Germany: Five-year rent freeze implemented in Berlin’s PRS market

Lawmakers have approved plans to implement a five-year rent freeze in Berlin as part of plans to rein in the German capital’s rental market.

Berlin’s Reichstag 

Berlin’s legislature supported measures, including the rent freeze, this week, more than six months after they were proposed by the administration.

The changes are likely to come into force by the end of February, however, opposition parties have revealed their intention to challenge the decision in court, Bloomberg reports.

Katrin Lompscher, head of urban development and housing, put the initiative forward. It is hoped that the changes will ease the burden on tenants after a property boom has caused rents to double in the last ten years.

Ms Lopscher said: “We don’t want Berlin to become a copy of overpriced cities like London and Paris, where many people can no longer afford an apartment.”

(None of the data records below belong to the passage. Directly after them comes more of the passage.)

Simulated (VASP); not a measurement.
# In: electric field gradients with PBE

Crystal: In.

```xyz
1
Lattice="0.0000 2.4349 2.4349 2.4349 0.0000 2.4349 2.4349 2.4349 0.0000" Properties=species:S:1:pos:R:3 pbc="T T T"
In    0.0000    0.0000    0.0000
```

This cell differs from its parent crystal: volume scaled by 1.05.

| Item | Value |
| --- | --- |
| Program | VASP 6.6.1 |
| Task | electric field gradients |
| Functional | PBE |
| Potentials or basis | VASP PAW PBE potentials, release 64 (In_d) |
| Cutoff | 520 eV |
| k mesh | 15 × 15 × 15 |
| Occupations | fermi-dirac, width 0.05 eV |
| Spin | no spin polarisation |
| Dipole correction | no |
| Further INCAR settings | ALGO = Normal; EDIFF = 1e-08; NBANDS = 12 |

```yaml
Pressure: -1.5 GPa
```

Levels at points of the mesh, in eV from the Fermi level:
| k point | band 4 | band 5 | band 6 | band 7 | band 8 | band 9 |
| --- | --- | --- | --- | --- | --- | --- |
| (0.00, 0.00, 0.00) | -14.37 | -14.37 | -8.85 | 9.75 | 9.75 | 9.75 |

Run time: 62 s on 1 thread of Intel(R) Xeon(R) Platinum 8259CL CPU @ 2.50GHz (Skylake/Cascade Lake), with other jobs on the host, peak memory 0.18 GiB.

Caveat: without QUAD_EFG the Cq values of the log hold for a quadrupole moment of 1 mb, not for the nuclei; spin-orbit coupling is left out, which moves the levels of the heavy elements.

Out of 150 votes, 85 lawmakers voted in favour of the changes and 64 voted against, with one abstention.

According to a spokesperson, The Christian Democratic Union, Chancellor Angela Merkel’s party, which is in opposition in Berlin, plans to challenge the measures in Germany’s constitutional court “as soon as possible”.

The legal challenge can only occur once the new legislation takes effect.

Opponents fear the plan has the potential to push investors out of the city. Shares in major landlords in the city have fallen since the announcement.